Martin, in a remarkable performance by Zubin Varla, is the epitome of a buttoned up, professional of his era, on the brink of collapse and smoking incessantly as the only way to stave it off, while longing for Ancient Greece. He sees in Alan, whose inexplicable blinding of six horses horrifies everyone, a reflection of himself. Martin is increasingly oppressed by normality, and starts to believe that helping Alan to become ‘normal’ could be worse, even, than what Alan has done.
Ethan Kai brings a thoroughly believable teenage uncertainty and intensity to Alan, but Bennett’s production highlights a theme that seems to have been missing from previous versions. By showing the horses – usually played by actors in masks – as muscled and gagged hunks of sexuality, it becomes clear that Alan’s repressed attraction to men is at the play’s core.
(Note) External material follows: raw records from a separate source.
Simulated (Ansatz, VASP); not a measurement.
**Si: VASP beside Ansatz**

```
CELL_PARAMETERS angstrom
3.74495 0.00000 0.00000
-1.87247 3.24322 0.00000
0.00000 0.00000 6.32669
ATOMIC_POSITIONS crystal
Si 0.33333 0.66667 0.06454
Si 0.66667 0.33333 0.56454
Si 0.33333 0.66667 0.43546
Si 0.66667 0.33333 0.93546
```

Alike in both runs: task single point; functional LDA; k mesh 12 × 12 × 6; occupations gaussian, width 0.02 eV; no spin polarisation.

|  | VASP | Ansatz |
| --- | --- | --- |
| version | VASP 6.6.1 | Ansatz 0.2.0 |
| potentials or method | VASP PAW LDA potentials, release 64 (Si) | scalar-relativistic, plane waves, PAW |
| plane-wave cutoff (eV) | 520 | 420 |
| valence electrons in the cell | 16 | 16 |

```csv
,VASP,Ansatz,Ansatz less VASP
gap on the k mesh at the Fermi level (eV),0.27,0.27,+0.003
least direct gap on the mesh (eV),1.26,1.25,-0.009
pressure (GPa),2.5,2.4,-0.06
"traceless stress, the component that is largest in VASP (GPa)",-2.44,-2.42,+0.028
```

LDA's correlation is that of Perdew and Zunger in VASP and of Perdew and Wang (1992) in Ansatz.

Alan’s family is tied up by religious and social constraint, and there is a delightfully awkward scene in which Alan and his girlfriend Jill (Nora Lopez Holden) run into his mortified father (an excellent Robert Fitch) at a porn cinema. The moment that haunts him, standing between him and ‘normality’ and causing him to mutilate the horses, who have seen his failed attempt to have sex with Jill, was on a beach.
A man riding a horse swept him into his arms and onto its saddle. Horses, whose flanks he strokes and whose sweat he licks, are a metaphor and substitute for a sexual connection with men. This makes direct sense of a play which has been seen as concerned with more abstract themes of freedom in a modern society. Bennett has created an entirely compelling evening, which reveals new layers to Peter Shaffer’s play that we can now only see because we have changed as a society since it was first performed – a sure sign of a classic.